The last two times we went to a movie theater we were the only ones viewing the show we saw. It was a little weird, but at least we could talk during the movie without bothering anyone.
Last Friday we had a different experience when we went to see Steven Spielberg’s “Lincoln.” There were a few empty seats, but not many. It was only 3:50 in the afternoon, but a lot of people wanted to see that movie.
We both thought that “Lincoln” was fantastic. Daniel Day-Lewis portrays Abraham Lincoln so convincingly that I felt in my heart that I was watching the real president. And, I was surprised at how good Sally Field was as Mary Todd Lincoln. Her performance was also extraordinary.
The credits are filled with names you’ll recognize, and all of them were well cast. The writing was excellent – largely based on accounts from the era, I’m sure – and it was a beautifully photographed movie, even in the scenes where the subject matter was somewhat gruesome. I’d be surprised if the movie “Lincoln” didn’t receive a dozen Oscar nominations.

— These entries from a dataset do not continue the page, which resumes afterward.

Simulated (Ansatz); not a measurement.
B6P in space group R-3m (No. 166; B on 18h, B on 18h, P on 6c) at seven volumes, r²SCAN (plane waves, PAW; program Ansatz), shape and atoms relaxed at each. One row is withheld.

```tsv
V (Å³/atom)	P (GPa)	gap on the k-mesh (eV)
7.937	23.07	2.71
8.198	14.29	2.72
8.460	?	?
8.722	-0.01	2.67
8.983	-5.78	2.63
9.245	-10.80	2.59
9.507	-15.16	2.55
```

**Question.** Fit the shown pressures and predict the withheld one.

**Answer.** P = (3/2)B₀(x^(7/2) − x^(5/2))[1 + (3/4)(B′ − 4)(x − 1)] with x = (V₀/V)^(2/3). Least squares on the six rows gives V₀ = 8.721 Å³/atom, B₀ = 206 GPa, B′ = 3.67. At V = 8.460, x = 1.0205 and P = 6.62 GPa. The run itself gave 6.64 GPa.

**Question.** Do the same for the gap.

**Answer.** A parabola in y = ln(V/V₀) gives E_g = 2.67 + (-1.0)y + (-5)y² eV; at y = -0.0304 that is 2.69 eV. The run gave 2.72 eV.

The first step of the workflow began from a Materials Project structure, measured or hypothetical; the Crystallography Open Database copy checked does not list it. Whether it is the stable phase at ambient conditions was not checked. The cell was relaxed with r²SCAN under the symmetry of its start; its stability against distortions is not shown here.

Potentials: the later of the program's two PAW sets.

Both of us have had a growing interest in Abraham Lincoln for some time. We visited the new museum and library in Springfield a few years ago, and plan to return soon. We’ve watched the Ken Burns documentary on the Civil War several times, and Lincoln is obviously a major character in that. In addition, I just finished a book of anecdotes about Lincoln, written, I think, around the turn of the last century. The stories are by people who knew him, or had relatives who had interacted with him. I felt that I got to know Lincoln a little better through that book
Abe Lincoln was an odd (he even said so) and remarkable man. He had great humility, great knowledge, and great wisdom. He came to office at a very difficult time in our nation’s history, and knew the challenges would be great, but never turned his back on them, or blamed others for his failures.
I encourage anyone with an interest in American history to see “Lincoln.” If you’re like me, you’ll gain more respect for Abraham Lincoln, you’ll better understand the times in which he faced his challenges, and the tragedy of his death will become personal to you.
Times have changed in so many ways. Our country is facing a lot of challenges now, and it’s not fair to compare our current president, or any other president, to Lincoln. It would be something, though, to once again have someone with the unique experience and abilities that Abe brought to that office, along with his moral core and clear vision. Whether the modern day electoral process will allow that remains to be seen. For now, we can emulate President Lincoln in our own lives to the extent that we are able. Living each day with kindness, humility, and humor would be a good start.